The presentation of the 33-piece line of clothes and accessories for women came three weeks before the anticipated opening of the “Fashion Forward — Three Centuries of Fashion” exhibition, for which the Swedish fashion giant is the exclusive sponsor.

The exhibition, which will span fashions from 1715 to 2015, will include a style from the H&M archives — a look from the first H&M designer collaboration with Karl Lagerfeld in 2004. In addition, Pamela Golbin, chief curator of fashion and textiles at Les Arts Décoratifs, picked two pieces of the latest Conscious Exclusive collection — a jacquard coat and a wedding dress — to create a look that will be displayed in the showcase.

“It will be amazing to be part of such an exhibition. I think the exhibition will have impact on fashion for a few seasons to come,” Ann-Sofie Johansson, creative adviser at H&M, said.

“The jacquard is from an 18th-century textile and the cuttings are from an old riding coat,” explained Johansson, referring to the coat made of fabrics including recycled polyester, that was selected for the exhibition. “We had to make it a modern piece. That’s the tricky thing: to take something from another century and make a modern shape.”

The wedding dress that was picked was inspired by the Art Déco period, with its decorations, deep armholes and organic silk. Embroideries are made of beads and rhinestones of recycled glass. It’s one of the three wedding dresses in the collection, which marks H&M’s first wedding dresses.

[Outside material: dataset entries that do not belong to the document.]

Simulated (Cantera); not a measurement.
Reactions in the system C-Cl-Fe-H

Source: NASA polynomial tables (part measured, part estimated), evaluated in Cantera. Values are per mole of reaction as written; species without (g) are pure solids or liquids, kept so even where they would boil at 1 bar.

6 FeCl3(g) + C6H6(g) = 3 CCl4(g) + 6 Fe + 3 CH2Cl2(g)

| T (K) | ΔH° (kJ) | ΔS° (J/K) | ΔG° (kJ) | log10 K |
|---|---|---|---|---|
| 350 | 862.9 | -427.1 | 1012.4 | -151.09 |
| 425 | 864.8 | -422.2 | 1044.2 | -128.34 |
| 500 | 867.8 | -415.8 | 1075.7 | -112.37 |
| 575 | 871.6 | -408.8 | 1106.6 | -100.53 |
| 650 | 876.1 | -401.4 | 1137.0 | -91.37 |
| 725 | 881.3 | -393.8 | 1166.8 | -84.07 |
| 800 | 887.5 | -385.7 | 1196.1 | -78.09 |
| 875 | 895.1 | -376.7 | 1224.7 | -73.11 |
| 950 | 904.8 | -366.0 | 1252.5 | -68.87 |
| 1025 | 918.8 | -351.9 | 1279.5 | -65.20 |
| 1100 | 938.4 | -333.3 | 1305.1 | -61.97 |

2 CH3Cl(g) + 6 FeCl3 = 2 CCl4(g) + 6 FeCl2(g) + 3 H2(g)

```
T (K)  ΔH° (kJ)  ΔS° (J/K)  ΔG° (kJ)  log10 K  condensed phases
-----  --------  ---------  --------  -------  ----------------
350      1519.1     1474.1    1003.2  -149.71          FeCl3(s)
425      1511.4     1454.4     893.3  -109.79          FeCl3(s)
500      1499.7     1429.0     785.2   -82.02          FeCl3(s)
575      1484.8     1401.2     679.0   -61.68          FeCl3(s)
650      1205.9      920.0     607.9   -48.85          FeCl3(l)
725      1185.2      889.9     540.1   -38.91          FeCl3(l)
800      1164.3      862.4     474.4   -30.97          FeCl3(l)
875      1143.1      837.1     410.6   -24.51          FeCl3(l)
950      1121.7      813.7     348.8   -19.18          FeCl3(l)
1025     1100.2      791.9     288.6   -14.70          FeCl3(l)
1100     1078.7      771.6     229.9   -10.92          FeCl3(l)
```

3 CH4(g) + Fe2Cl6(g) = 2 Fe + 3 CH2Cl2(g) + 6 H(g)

“We call them wedding dresses but you don’t have to marry to wear them. I don’t want to marry but I want to wear the lace dress anyway,” Johansson said, referring to the long, high-collar dress with long sleeves that has an Edwardian vibe. She called the third dress more “classic” with its “princess shape.” “But with its ripped things, it comes a bit trashy, which is very nice,” she added.

Other standout pieces include a lace top that has a Victorian feel; an artist blouse; a dress with a print inspired by the work of Gustave Moreau; a pair of black slippers with a bow made of a Tencel and organic satin, and clip earrings in Denimite, made of recycled worn-out denim.

“The fiber is made with old denim that is shredded and mixed into an organic resin. You would think that it’s heavy. It looks like a marble-ous stone but it’s very light,” Anna Gedda, head of sustainability at H&M, explained.

Prices range from 14.99 euros, or $16.65 at current exchange, for Denimite clip earrings to 499 euros, or $554, for the Deco-inspired wedding dress.

The collection will be launched on April 7 in about 180 selected stores worldwide and online, coinciding with the opening of the exhibition. A cocktail event is slated for April 5 at the museum, with VIPs getting an exclusive preview. An ad campaign featuring Julia Restoin Roitfeld is to appear in magazines starting later month, and in stores on April 7.

Launched in 2011, the Conscious Collection uses sustainable materials such as organic cotton, organic linen, Tencel and recycled polyester. H&M has since expanded the initiative to include a Conscious Denim line and a garment collection initiative that allows customers to drop off their used clothing at its stores.